We here at the Department of Electronic Entertainment possess vast pools of intel about the gaming industry. We deal with situations every day that would leave most Americans cowering in terror. But some secrets don’t require a team of espionage specialists; some secrets about the gaming industry are widely understood by long-time gamers yet unknown by most of the population. While the following revelations may seem obvious to most gamers, the financial security of the industry is based on uninformed consumers not being able to catch on. If the mainstream media, and hordes of gift-buying relatives were to ever learn the following five secrets, it could spell disaster for the major video game publishers:
1) The Hot New Game Will Cost $20 Soon: Most games release at a cost of 60 dollars, and some of them can retain that price for a while, but just about every game will see a price cut of around 25 percent two months after launch. The price cuts will keep coming and it is very common for a 60 dollar game to hit 20 after a year on the market. Only top-tier franchises like Call of Duty or Halo can hold onto launch prices for more than a few months, and even hits like this year’s Bulletstorm and Portal 2 are already selling at half of their original prices. Buyers with even a modicum of patience can see their gaming dollar go much farther, and savvy shoppers can have the three biggest games of last year for the same price as this week’s new game.
2) The New Console Isn’t As Good As The Old One: Gamers know to never buy a console at launch. There are always hardware problems, the line-up of launch games is lackluster at best, and it will take several revisions of both the hardware and software before the manufacturers get it right. This has never more apparent than with the Nintendo 3DS, which saw a significant price break after a few months on the market, and is getting a joystick add-on peripheral after less than a year on the market. But Nintendo isn’t the only company that had launch problems; it took years for the Xbox 360 to end the “Red Ring Of Death” problem, and the PS3 was first released with a controller that didn’t even have Sony’s trademark Dualshock vibration feature. All of these troubles in the last generation have been worked out, but the next generation of Wii-U’s and Playstation Vitas will come with brand new set of problems at launch. The Xbox 360 in its seventh year on the market will be a better product than the Xbox 720 in its first year.
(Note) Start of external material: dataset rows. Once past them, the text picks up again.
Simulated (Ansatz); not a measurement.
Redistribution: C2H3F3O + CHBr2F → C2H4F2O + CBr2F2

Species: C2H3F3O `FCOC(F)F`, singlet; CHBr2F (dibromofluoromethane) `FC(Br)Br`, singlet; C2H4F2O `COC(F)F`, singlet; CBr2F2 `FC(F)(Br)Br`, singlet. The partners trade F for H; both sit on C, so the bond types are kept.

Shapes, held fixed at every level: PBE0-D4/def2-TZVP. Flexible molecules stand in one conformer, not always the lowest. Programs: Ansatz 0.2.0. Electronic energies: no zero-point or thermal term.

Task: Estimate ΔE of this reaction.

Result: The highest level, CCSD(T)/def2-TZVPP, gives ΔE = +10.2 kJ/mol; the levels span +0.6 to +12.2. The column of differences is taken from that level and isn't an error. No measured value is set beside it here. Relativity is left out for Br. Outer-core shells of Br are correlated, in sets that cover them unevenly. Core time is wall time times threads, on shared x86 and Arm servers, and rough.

3) Pre-Order Bonuses Aren’t Worth It: In order to temp buyers into paying those launch prices for games, most retail chains now offer exclusive pre-order bonuses. Buy the game from a particular store and you’ll get a unique weapon to use in the game. Pay for it before it even comes out, and you’ll get yet more free goodies! It sounds like a great deal, but the bonus items are essentially costing the buyer 20 or more dollars. Is having a special gun from a pre-order worth the amount of money that would be saved by buying the game two months later? Probably not, especially since the people who make the game have spent plenty of time trying to find the perfect balance of difficulty, and wouldn’t want to give away anything that unbalances the gameplay.
4) There Will Be A GOTY: The hot new game just keeps getting better as three or four packs of Downloadable Content are released in the months that follow. Costing a mere 10-15 dollars each, these DLC morsels are highly tempting impulse buys. Yet all of these DLC packs, plus the original game will be compiled in a Game Of The Year Edition. This GOTY Edition, or “Ultimate Edition” will be carefully priced at the exact amount of all the DLC put together. It will also include all of the pre-order bonuses, making the pre-orders even less appealing. That modicum of patience mentioned above can go even further with games from genres that typically have loads of DLC. Shooters and any title that boasts of “Open World” gameplay fall into this category. GOTY Editions have been appearing earlier and earlier, with the L.A. Noire “Complete Edition” appearing on PC less than six months after launch.
5) Most Games Are Terrible: The one painful secret that impulse buyers, casual gamers and gift-giving grandmothers will never catch on to is the fact that any particular game is most likely awful. Game developers make tons of great games every year, but for every Skyrim, there are dozens of shameless rip offs, movie adaptations, and unnecessary sequels. These are bought by the unwary, the excessively-optimistic, and well intended relatives who just know that their niece “Likes Barbie and has a Nintendo”. There are also mountains of casual, cheap games that are marketed at uninformed consumers who play Whateverville simply because they don’t realize the caliber of game available to them if only they weren’t intimidated by the number of buttons an a Dualshock controller.
If game buyers exhibited a bit more patience, and if the public were slightly more informed about the patterns game publishers have demonstrated in the past, the industry would be in serious trouble.